Where the streets have historically relevant names (Part 3)

Where the streets have historically relevant names (Part 3)

This drawing of the Getto Block Building, designed by famed architect William Henry Sternberg, is reprinted from the 1887 Journal of Commerce. Getto, a Wichita pioneer, ran a number of local businesses, including a wholesale grocery and a mineral water bottling plant. The Getto Block burned in 1923, killing nine. Source: Wichita/Sedgwick County Historical Museum

In the past two editions of Wichitarchaeology, we have examined the origins of some of Wichita's place names — in particular, Bleckley Drive (named for World War I hero Lt. Erwin Bleckley) and Hoover's Orchard (a residential neighborhood which was once a hugely successful commercial orchard run by the Hoover family). This has stimulated a fair amount of reader feedback, mostly in the form of questions regarding the names of other Wichita streets and areas. We will cover several of these in this and next week's columns.

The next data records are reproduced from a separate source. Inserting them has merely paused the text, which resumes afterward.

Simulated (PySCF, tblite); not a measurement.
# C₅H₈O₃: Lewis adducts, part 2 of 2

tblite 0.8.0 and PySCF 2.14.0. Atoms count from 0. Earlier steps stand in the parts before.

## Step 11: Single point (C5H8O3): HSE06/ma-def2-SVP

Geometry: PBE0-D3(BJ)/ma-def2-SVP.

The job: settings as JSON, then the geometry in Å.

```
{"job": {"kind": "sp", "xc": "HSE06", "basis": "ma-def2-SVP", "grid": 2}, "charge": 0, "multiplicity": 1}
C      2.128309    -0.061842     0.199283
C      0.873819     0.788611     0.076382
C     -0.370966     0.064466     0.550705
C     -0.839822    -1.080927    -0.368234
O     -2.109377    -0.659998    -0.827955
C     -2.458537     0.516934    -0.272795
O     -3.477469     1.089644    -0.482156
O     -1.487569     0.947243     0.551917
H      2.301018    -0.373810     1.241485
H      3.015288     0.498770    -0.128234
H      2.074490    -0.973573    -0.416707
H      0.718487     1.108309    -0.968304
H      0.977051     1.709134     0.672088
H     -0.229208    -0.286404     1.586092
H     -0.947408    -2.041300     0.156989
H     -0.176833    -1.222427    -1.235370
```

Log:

Among the street names that have our readers curious are (presented alphabetically) Getto, Harry, Hydraulic, Nims, Orme, Osie, Rutan and William. All appear to have been named after local landowners, merchants, civic leaders, etc., with the exception of Hydraulic.


These days the bulk of what was known for decades as Getto Avenue has been converted into a drainage canal running roughly from Hillside to Grove, just south of Central — an area of town prone to flash street floods during sudden downpours. Its namesake is Wichita pioneer Peter Getto, who emigrated from Weissenburg, Germany (via Ohio) to our fair city in its earliest days, circa 1870-71.

Getto rose from humble beginnings, doing odd jobs including jerking sodas and hustling wholesale cigars. Over time, he became a successful businessman in Wichita involved in numerous varied trades and building several landmark commercial and residential buildings in the young city.

He was among the earliest grocery barons in the region, along with Albert Hess, his partner in Wichita Wholesale Grocers. He later operated a highly lucrative mineral water bottling plant on the southwest corner of Second and Main; he moved that business, then razed the modest building and erected a handsome four-story office block in its place.

Peter Getto served as a city councilman for four years. He died of a sudden heart attack in 1902 at the age of 60. The "Getto Block" building at Second and Main was destroyed in a calamitous and deadly fire in 1923. A section of Wichita he platted, the Getto Addition, is named for him, as is the aforementioned street/canal.


It is uncommon for streets named after real people to bear their first names. Wichita's William Street is named for town founder William Greiffenstein, who suggested that his own surname may prove too long for street signs. (More on that next week.) But what of Harry? Perhaps the city council thought too little of "Hill Street."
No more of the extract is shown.